Resolution: More novels this year :) The "one bright book" as D.H. Lawrence said.

mal4mac
12-10-2013, 07:32 AM
Well that's what the book was called... It doesn't actually contain every story he wrote I don't think.

The complete set comes in about about ten thick volumes.

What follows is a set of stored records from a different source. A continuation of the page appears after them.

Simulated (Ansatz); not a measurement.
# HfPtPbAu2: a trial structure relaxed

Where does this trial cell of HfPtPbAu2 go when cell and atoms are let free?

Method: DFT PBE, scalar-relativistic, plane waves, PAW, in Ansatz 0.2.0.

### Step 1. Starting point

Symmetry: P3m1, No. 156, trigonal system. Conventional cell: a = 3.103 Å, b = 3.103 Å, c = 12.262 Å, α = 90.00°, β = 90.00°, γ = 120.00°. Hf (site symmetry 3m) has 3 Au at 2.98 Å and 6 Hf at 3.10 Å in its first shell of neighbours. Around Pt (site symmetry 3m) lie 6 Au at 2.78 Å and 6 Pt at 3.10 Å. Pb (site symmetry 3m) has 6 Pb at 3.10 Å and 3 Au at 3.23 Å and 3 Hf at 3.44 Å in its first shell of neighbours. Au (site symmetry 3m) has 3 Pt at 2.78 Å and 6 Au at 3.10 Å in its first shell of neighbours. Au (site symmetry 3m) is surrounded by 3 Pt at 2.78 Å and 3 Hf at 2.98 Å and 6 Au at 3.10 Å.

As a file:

http://www.eldritchpress.org/ac/jr/

Poetaster
12-10-2013, 08:42 AM
Finished this year:

Twilight of the Idols and The Antichrist by Friedrich Nietzsche
The Burial at Thebes by Seamus Heaney (Translation of Sophocles’s Antigone)
The Three Theban Plays by Sophocles (translated by Robert Fagles)
The First Forty Nine Short Stories by Ernest Hemingway
Opened Ground: Poems 1966-1996 by Seamus Heaney
J.M.W. Turner: The Man Who Set Painting on Fire by Olivier Meslay
Vineland by Thomas Pynchon
To the Lighthouse by Virginia Woolf
The Canterbury Tales by Geoffrey Chaucer (Modernized by Nevill Coghill)
Christine by Stephen King
Death of a Salesman by Arthur Miller
Cannery Row by John Steinbeck
The Lonely Londoners by Sam Selvon
Carry on, Jeeves by P.G. Wodehouse
The Jungle Book by Rudyard Kipling
Beowulf translated by Seamus Heaney
Hesiod and Theognis Translated by Dorethea Schmidt Wender
Eldritch Tales: A Micellany of the Macabre by H.P. Lovecraft
On Love and Barley – Haiku of Basho (translated by Lucien Stryks)
The Eclogues by Virgil (translated by Guy Lee & Latin text)
Inferno by Dan Brown
Dante’s The Divine Comedy translated by Henry Wadsworth Longfellow
Theocritus's Idylls (Translated by Anthony Verity)
A Choice of Christina Rossetti’s Verse
The Scarlet Letter by Nathaniel Hawthorne
Beowulf translated by Seamus Heaney (Norton Critical Edition)
Rime de Dante Alighieri
The Birth of Tragedy by Friedrich Nietzsche
North by Seamus Heaney
Pillars of Hercules by Paul Theroux
Great Expectations by Charles Dickens
A Boy’s Will by Robert Frost
North of Boston by Robert Frost
Slaughterhouse 5 by Kurt Vonnegut
Breakfast of Champions by Kurt Vonnegut
Mountain Interval by Robert Frost
9-11: Was There An Alternative? By Noam Chomsky
The Illiad by Homer (Fagles translation)

I aim to finish before the end of the year:

The Odyessy by Homer (Fagles translation)

Of the read so far (and I'm on the last book of The Iliad, so I am adding that too) the biggest surprises has been the Haiku of Basho, which I found enchanting, and I might check out more Japanese writers now, and Slaughterhouse 5 by Vonnegut. I had never read Vonnegut before, and I liked it so much I went out and got Breakfast of Champions, which frankly isn't as good I don't think. The Iliad (which I have read before, and I told you I was counting it) I have read before, but it was a surprise just how easily I got back into the whole mood the poem put me in the first time reading it.

Edit: The Lonely Londoners, by Sam Selvon was also another really nice surprise. What a good book!

krishna_lit
12-10-2013, 10:17 AM
As for me, it's 'Hearts in Atlantis' by Stephen King and hardcover illustrated Telugu translation of 'How People Found The Shape of the Earth' by Anatholy Tomilin. Currently in the middle of both the books. Also started reading 'Brave New World' by Aldous Huxley, but I don't think I'll be tackling with it now.

maxphisher
12-10-2013, 11:41 PM
I enjoyed it despite the fact that it is not an overly uplifting book. There are points where the narrator's footnotes, though sometimes entertaining, get to be a bit tedious. But overall, it was an interesting and enjoyable read. I, however, am a fan of Diaz's very casual and pop-culture laden prose style.